The present invention relates to systems and methods for connecting a crane suspension assembly to a support column on a crane. More particularly the present invention relates to systems and method for connecting a pendant to an intermediate location on a crane boom.
Lift cranes typically include a carbody; ground engaging members elevating the carbody off the ground; a rotating bed rotatably connected to the carbody such that the rotating bed can swing with respect to the ground engaging members; and a boom pivotally mounted on the rotating bed, with a load hoist line extending there from. For mobile lift cranes, there are different types of moveable ground engaging members, most notably tires for truck mounted cranes, and crawlers. Typically mobile lift cranes include a counterweight to help balance the crane when the crane lifts a load. Typical cranes include a boom suspension that is used to change the angle of the boom and provide tension forces to offset the forces applied to the boom by the load on the load hoist line so that the boom can behave as a column member with only compressive forces acting through the length of the boom.
Typical cranes are designed to be set up with different boom length configurations to optimize the capacity that the crane can handle, only using as long of a boom as is necessary for a particular lift operation that the crane is being set up for. Since the boom length will vary between different configurations, the boom suspension also has to be designed to accommodate different boom lengths. Typically the boom suspension includes multiple sections of suspension members that are connected together, sometimes referred to as boom backstay straps, which connect between the top of the boom and either an equalizer suspended between the boom and a fixed mast, or between the boom and the top of a live mast. The suspension member may be rigid such as steel bars or may be flexible such as wire or synthetic rope. On a crane with a relatively long boom, the suspension may additionally be connected to the boom at an intermediate location less than the top of the boom. On a typical crane with a fixed mast, the boom hoist rigging has multiple parts of line that run between the equalizer and the top of the mast, and is used to control the angle of the boom.

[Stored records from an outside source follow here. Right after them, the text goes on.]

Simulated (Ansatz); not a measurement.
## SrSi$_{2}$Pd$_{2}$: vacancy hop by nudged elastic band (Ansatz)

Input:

Since the crane will be used in various locations, it needs to be designed so that it can be transported from one job site to the next. This usually requires that the crane be dismantled into components that are of a size and weight that they can be transported by truck within highway transportation limits. The ease with which the crane can be dismantled and set up has an impact on the total cost of using the crane. Thus, to the extent that fewer man-hours are needed to set up the crane, there is a direct advantage to the crane owner or renter.
It is convenient to transport the sections of the boom straps and jib backstay straps with the sections of boom between one job site and the next. This is because, for the most part, the number of sections and the length of each section of the boom straps and the jib backstay straps that will be needed are dependent on the number and lengths of the boom sections that are used to construct the boom. For example, a 100 foot boom may be made from a 10 foot boom butt, a 10 foot boom top and four 20 foot boom inserts. However, if the boom is going to be 120 feet long, five 20 foot boom inserts will be used. If the boom is going to be 130 feet long, five 20 foot inserts and one 10 foot insert will be used.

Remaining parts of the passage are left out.